After falling -13.5% in 4Q 2018, the S&P 500 Index returned +13.7% in the first quarter of 2019.  The swift decline and equally rapid recovery were both triggered by changes in investor sentiment as opposed to changes in underlying economic or business fundamentals.  Investor concerns emerged late in 2018 regarding trade tensions and a hawkish Fed; this combination created fears of impending global economic recession.  These concerns appeared to fade during the first quarter of 2019 due to positive progress on US/China trade talks and dovish comments from the Federal Reserve. Throughout this period we have witnessed a significant decline in longer maturity Treasury yields and a flattening of the yield curve.  After reaching 3.2% in late 2018, the 10-year note yield fell below 2.4% in March, its lowest level in more than a year despite the Fed’s four 2018 rate hikes.  In response to these changes, all S&P 500 sectors were positive in the first quarter, with the best returning +20% (technology) and the worst returning +7% (healthcare).  The S&P 500’s forward P/E ratio increased from 15.4x at the end of 2018 to 17.1x at the end of the first quarter.  The index’s median valuation over the past ~30 years is 16.4x; while it is now slightly above median, it is considerably lower than the 20x level where it began 2018. 

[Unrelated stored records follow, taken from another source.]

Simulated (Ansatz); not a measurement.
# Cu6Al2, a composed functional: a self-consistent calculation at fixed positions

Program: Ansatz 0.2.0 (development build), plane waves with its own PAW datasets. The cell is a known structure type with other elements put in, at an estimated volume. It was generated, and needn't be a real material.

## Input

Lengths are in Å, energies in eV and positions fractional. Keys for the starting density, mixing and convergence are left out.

While the overall market appears fairly valued, we find solace in the large valuation disparity between certain segments of the market—some are attractively valued, some richly valued.  The S&P Banks Industry Group trades at 9.9x forward earnings.  The median multiple for banks over the last 30 years is 12.0x, so the group currently trades at about 80% of its historical average.  Considering that banks’ balance sheets are as strong as they have been in decades, and nearly 80% of earnings are being returned to shareholders via dividends and share repurchases, we view banks’ risk/reward tradeoff as especially compelling.  The portfolio’s banks trade at an even lower valuation (8.9x consensus earnings and 8.1x normal earnings) with a payout yield of 11% (dividends + share repurchases as a percentage of total equity).  Conversely, the S&P Utilities Industry Group trades at 18.8x forward earnings, or double the valuation of banks.  The median multiple for utilities over the last 30 years is 14.4x, so the group currently trades at about 130% of its historical average.  Opposite of banks, utilities have added financial leverage, increasing net debt to EBITDA by 50% over the past decade from 3.4x to 5.1x.  Utilities can support higher debt levels than most other businesses, but paying high multiples for slow growing businesses with increased leverage is not an attractive proposition in our view.  Recognizing the considerable valuation dispersion across sectors, the portfolio exhibits larger-than-normal sector deviations from the benchmark. 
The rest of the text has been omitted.